After secretly visiting China to mark the 25th anniversary of the 1989 June 4th crackdown last week, Tiananmen protest leader Zhou Fengsuo commented that “the massacre was for this small fraction of families that control China, not for the general well-being of the Chinese. If you look at the people who were hardliners 25 years ago, they are all billionaires now” (via Sunny Yan). At The Diplomat, Sydney University’s Kerry Brown suggests that the interests of the Party’s elite dynasties are more influential now than ever:
As Bloomberg and others have made clear in their tracking of top Chinese families, in the 21st century China seems to be returning to a family-run country rather than a place where individual imperial-style strongmen rule the roost. The family dynamics may well explain why Xi has so vigorously prosecuted his campaign against the grubby money-hungry arriviste Zhou Yongkang, who only has venal business men supporting him. It might also explain the story of the assembly of the Xi clan in 2008 in Beijing where the matriarch, Qi Xin, reportedly berated all the members for being too involved in making money and not focused enough on family honor.
In the family context, obligations are so strong that promises hardly need to be spoken, but they evidently exist. Family honor reigns supreme. Yes, honor involves wealth and power, but it is also something more than that. Seeing China as a place where leaders drum the beat of national greatness while at the same time they are prosecuting campaigns for their clan and tribal interests helps us to make a little more sense of the complexity and ambiguities in the way they speak. Their motivations and promises point in two directions – abstractly to the grand society in which they sit at the top, but more concretely to their own network of interests, the most crucial of which are family ones. [Source]
When China marked the 100th birthday of Xi’s father Xi Zhongxun in extravagant style last year, conflicting analyses suggested that Xi was playing the occasion up to emphasize his political authority, and playing it down to avoid being seen as a pampered and privileged princeling. He appears keen to project himself to the public as a down-to-earth man of the people, an image polished by flourishes like a well-publicized bun-shop expedition, but based on his seven years in rural Shaanxi during the Cultural Revolution. He discussed this period in a newly unearthed interview from 2004. From Chris Buckley at The New York Times:
“The first test was the flea test,” said Mr. Xi. “When I first got there, I couldn’t stand the fleas. I don’t know if they still have them. My skin was very allergic to them, and they bit my skin into swathes of red sores that became blisters that burst. It was so painful you didn’t want to live, but after three years my skin was as tough as ox meat and horse hide and wasn’t afraid of being bitten.”
[…] Mr. Xi speaks Mandarin Chinese like a Beijing native. But he said in the interview that he considered himself a native of the region where he was sent down, and that story of being redeemed politically by embracing sacrifice and work among the people remains a part of Mr. Xi’s populist political persona.

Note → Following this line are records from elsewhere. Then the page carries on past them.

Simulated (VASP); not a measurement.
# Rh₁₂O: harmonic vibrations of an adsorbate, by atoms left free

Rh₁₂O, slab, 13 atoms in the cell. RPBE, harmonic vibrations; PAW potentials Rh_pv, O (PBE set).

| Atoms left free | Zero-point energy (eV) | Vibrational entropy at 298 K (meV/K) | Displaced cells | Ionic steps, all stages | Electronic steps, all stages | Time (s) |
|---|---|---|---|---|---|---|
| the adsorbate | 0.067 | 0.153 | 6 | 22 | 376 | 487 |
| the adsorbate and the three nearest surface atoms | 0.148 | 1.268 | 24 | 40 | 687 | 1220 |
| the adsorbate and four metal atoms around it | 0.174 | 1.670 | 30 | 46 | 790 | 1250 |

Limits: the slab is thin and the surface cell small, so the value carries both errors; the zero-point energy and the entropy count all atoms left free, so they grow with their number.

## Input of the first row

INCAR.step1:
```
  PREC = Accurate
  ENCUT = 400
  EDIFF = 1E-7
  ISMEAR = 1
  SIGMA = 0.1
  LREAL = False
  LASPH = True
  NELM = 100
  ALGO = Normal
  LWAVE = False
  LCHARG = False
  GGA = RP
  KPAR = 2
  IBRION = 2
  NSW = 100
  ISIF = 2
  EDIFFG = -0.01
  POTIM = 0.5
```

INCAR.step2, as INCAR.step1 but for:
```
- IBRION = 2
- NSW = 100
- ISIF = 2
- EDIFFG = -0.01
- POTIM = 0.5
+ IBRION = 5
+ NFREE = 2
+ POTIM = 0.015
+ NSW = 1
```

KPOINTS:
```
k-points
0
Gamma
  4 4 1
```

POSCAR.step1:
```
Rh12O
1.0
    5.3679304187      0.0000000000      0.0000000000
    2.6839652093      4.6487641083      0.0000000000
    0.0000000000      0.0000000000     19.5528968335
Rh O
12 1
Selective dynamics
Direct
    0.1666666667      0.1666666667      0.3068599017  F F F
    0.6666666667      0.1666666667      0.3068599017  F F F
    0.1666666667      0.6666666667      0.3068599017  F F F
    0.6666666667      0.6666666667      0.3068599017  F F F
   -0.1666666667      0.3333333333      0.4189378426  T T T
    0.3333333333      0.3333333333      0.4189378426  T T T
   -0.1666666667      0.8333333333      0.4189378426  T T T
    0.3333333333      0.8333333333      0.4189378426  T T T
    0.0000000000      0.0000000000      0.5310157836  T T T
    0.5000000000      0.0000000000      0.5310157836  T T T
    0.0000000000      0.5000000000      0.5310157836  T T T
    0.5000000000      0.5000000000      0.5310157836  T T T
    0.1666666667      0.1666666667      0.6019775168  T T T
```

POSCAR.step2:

“I truly see myself as a Yan’an native,” he said. “Even now, many of the fundamental ideas and basic features that I’ve formed were formed in Yan’an.” [Source]
See more from Zhuang Pinghui at South China Morning Post [Update: and video with transcript at Sina.com, via Chris Buckley]. Other recent moves to burnish Xi’s image include the publication of a book of quotations—including “we cannot use the excuse of reform for our own interests”—and an editorial in an influential Party journal vigorously praising his political vision. From Cary Huang at South China Morning Post last week:
An editorial in the June issue of Qiushi – or “Seek Truth” – said Xi had put forward “new thinking, new views and new conclusions” in a series of important speeches since the 18th National Party Congress in November 2012 addressing the development of the party and the state.
The magazine praised Xi’s speeches as the “latest theoretical achievement in the development of socialism with Chinese characteristics as well as the development of Marxism and Leninism, and Mao Zedong thought”.
[…] “To suggest that his speeches are the theoretical guidelines for the whole party and country is to promote his status to the same level as Mao’s in party history,” said Zhang [Lifan], a party historian formerly with the Chinese Academy of Social Sciences. [Source]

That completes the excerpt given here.